Letter from Boston: the 2008 OIA Rendezvous

You are driving your family on an icy highway, and you lose control of the car.

As if gravity suddenly turns its back on you, the tires lose traction, the steering wheel spins, and your brain acknowledges the reality that you're going to hit something. Hard.

But you don't know what that something is going to be. So you hope that the coming impact is minor. That the impact is only a tree.

Only a tree. It's incredible to be rooting for impact with a giant fixed object that's sure to snap an axle and total the car and probably shatter at least two windows. But that's what you're doing. That's what we're doing. And that's the world as it stands right now.

Framed by an uncertain future, there was indeed something special about the election year OIA Rendezvous, completed last night in the grand city of Boston.

Structurally speaking, the format was no different than any OIA event held in the last decade. Speakers. Food. Booze. Speakers. Food. Nap.

But by virtue of the timing,... and I mean timing of the bad kind, the unexpected and staggering arrival of generational, game-changing shifts within mere days of eachother ... it was a truly remarkable and worthy event. Led by the most sobering, realistic, slap-in-the-face batch of keynotes and breakout sessions I have ever attended, I left the gathering inspired, energized, and (ironically) fully fueled up.

Undoubtedly, the speaker list was nailed down months ago: economics, politics, and consumer trends, as usual, were keynote priorities. They're ALWAYS keynote priorities.

But when the market is slipping, the election is tightening, and consumers feel more comfortable growing chickens in their backyard than buying a Costco card ... those keynotes were ingested and digested by a silent, rapt and concerned crowd.

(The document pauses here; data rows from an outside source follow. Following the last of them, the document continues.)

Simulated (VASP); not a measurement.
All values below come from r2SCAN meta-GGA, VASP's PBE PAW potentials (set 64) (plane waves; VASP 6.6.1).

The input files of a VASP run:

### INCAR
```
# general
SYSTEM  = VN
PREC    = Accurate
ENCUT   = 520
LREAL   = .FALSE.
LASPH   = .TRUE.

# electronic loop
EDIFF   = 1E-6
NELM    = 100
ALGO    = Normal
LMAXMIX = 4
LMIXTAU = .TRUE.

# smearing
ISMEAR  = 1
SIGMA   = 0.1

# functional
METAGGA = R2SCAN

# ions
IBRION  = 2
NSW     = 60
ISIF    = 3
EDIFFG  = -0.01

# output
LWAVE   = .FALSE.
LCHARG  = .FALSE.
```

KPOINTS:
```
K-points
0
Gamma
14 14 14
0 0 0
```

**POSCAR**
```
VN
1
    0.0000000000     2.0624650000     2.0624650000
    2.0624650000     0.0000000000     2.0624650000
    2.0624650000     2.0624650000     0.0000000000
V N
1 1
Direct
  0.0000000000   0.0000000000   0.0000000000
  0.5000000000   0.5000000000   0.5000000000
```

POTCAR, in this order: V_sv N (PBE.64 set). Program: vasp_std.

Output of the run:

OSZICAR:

The keynotes -- superstud Robert F. Kennedy Jr, economist Clyde Prestowitz, trendspotter Marian Selzman, NPR's Ken Rudin -- admitted their own uncertainty, comfortably turning to unscripted realism instead of canned powerpoints for impact, and left the gathering of CEOs with a head full of ideas about what the future might hold for those who live and love the outdoor lifestyle.

For all that's bad in the world today, and for all the things that scare the shit out of us as parents and business owners and friends, the big takeaway from the OIA Rendezvous was that outdoor world is more important, more relevant, and more essential to the future of our world than ever before.

Don't take my word for it. Just look around.